Question

What is the simplified radical form of \[\sqrt{40}\]?

Answer 1

Hint: In order to find the simplified radical form of \[\sqrt{40}\], firstly we are supposed to find out the largest perfect square from the factors of \[40\]. And then we have to express it in the product of the perfect square and a number such that the product gives the original number. Finally, apply the root and solve it for the perfect square. This will give us the required answer.

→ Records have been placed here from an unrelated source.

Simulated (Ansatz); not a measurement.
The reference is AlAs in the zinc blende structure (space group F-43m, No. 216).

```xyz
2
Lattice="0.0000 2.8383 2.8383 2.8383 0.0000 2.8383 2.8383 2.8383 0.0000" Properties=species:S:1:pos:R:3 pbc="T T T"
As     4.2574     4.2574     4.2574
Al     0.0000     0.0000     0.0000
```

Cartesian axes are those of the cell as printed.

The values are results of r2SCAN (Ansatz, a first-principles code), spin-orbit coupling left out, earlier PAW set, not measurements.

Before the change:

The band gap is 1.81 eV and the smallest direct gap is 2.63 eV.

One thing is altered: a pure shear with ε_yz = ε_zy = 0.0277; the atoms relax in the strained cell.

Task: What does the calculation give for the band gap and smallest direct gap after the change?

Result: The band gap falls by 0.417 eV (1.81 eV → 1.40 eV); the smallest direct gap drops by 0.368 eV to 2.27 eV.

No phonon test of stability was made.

Complete step by step answer:
Let us learn about the radical form. Expressing a radical in its simplified form means nothing but expressing the radical in such a form that it cannot be further simplified as square root, cube root or fourth root etc. it also means that removing a radical from the fraction if exists. We simplify the radicals because simplifying the radicals by applying the same simplification rules gives us the same answer which would be easy for tallying.
Now let us express \[\sqrt{40}\] in simplified form.
Firstly, let us find out the factors of 40. They are: \[1,2,4,5,8,10,20,40\].
Now we have to find the largest perfect square from the factors of \[40\]. We have only one perfect square in the list i.e. \[4\], so that would be considered as the largest perfect square.
Now, we will be writing it as the product of perfect squares and a number such that we get \[\sqrt{40}\].
\[\sqrt{40}=\sqrt{4\times 10}\]
Upon separating the terms, we can express it as
\[\Rightarrow \sqrt{40}=\sqrt{4}\times \sqrt{10}\]
Since one of them is a perfect square, we can simplify it. On simplifying, we get-
\[\Rightarrow \sqrt{40}=2\sqrt{10}\]
\[\therefore \] We can observe that this cannot be further simplified. So the simplified radical form of \[\sqrt{40}\] is \[2\sqrt{10}\].

Note: Radicals can be rational numbers but all rational numbers are not radicals. Radicals that have the same root and same radicand are called radicals. Radicals can be used in everyday life in calculating areas, surface areas, total surface areas etc.